Local media reports say shooting was also heard as a crowd of angry bare-chested skinheads, armed with batons, sticks and iron rods, forced their way through security cordons at the Tornado Festival in Miass, about 850 miles east of Moscow.
Fourteen ambulances were called to the scene, according to state news channel Rossiya-24. Some newswires reported that police stood back and watched the attacks and made no effort to intervene. The ITAR-Tass news agency said local police refused to comment.
Attacks on dark-skinned foreigners in Moscow and St Petersburg by Russia’s neo-Nazi skinhead movement have been relatively common in recent years. The Moscow Bureau for Human Rights has estimated that some 70,000 neo-Nazis are active in Russia — compared with a just few thousand in the early 1990s.

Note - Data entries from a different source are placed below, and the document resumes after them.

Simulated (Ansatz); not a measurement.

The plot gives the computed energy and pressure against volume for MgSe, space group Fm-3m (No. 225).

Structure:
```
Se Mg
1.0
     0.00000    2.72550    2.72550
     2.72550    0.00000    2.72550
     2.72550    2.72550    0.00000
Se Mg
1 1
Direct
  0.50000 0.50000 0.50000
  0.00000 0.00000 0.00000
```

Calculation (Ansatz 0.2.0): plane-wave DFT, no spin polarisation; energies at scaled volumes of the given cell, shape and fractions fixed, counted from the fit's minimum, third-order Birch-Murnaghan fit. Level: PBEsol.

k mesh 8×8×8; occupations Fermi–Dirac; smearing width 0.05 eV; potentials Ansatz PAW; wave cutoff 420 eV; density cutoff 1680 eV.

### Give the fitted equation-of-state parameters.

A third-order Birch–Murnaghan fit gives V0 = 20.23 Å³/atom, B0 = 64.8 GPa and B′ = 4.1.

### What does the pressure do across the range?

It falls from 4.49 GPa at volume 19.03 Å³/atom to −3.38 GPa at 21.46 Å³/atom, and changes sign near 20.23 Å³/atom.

Neo-Nazi and other ultra-nationalist groups mushroomed in Russia after the 1991 Soviet collapse. The influx of immigrant workers and two wars with Chechen separatists triggered xenophobia and a surge in hate crimes.
The January 2009 murder of lawyer Stanislav Markelov and journalist Anastasiya Baburova prompted a Kremlin crackdown on ultranationalists, who were blamed for the killings.
In April, a Moscow court banned the far-right Slavic Union, whose Russian acronym SS intentionally mimicked that used by the Nazis’ infamous paramilitary. The group was declared extremist and shut down.
At the time leader Dmitry Demushkin told the Associated Press the group tried to promote its far-right agenda legally and warned that the ban would enrage and embolden Russia’s most radical ultranationalists.
The movement is so deeply embedded in the country’s culture that militant groups have sprouted up around Russia to fight it. Anti-racist groups regularly spearhead attacks on ultranationalists, sparking revenge assaults in an intensifying clash of ideologies.
Racially motivated attacks, often targeting people from Caucasus and Central Asia, peaked in 2008, when 110 were killed and 487 wounded, according to independent watchdog Sova.